I'm having a great time in my life right now, partying, making new friends, going out and doing stuff I've always wanted to do.
I was pretty introverted for the last few years, I wouldn't talk to anyone without a pc to block the personal part of it, no one aside from a few close friends.
Yet I felt like I was in control, I had a grip on my life because I shut the world out it was easier to maintain that control.
Now I feel like I am mired in chaos again, and I don't like it. I am tempted to just close the door again, to hide from the chaos until I regain control again because my choices in the face of fun couldn't be more idiotic at times.
I know if I don't stop swimming out there something really bad could happen, my financial choices recently have all been geared towards fun times, and I have to say I have shirked some major responsiblities in favour of the fun aspect, there is always a price in the end.
It goes like this:
"Berbs, fancy going notting hill carnival, we can hit the clubs saturday and sunday night, and get wasted through the day partying on the streets through sunday and monday"

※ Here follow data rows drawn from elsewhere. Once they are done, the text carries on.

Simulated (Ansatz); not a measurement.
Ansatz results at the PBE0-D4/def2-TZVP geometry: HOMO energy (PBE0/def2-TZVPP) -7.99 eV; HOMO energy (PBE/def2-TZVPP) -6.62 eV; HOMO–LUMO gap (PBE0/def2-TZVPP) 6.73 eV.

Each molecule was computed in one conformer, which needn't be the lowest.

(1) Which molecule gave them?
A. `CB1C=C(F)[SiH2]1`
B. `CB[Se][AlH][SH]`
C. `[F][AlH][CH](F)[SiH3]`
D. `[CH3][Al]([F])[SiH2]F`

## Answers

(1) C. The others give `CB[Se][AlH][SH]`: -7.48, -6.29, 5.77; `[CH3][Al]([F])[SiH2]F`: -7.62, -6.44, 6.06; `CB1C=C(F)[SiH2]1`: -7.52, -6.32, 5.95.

me = *well I have saved up this money for a new vacuum cleaner, but you know what, screw that, let me go blow this wad of cash in 2 days flat, because that sounds like fun*
My isfj friend paces the fun she has, once in a blue moon she will consider her proper duties done, and maturely set aside some "fun money" .
The sensible, and yet boring way to do things, since she rarely goes out and that doesn't look like fun to me anymore.
Anybody else find that they only do chaotic fun, and not sensible fun?
I'm drowning here.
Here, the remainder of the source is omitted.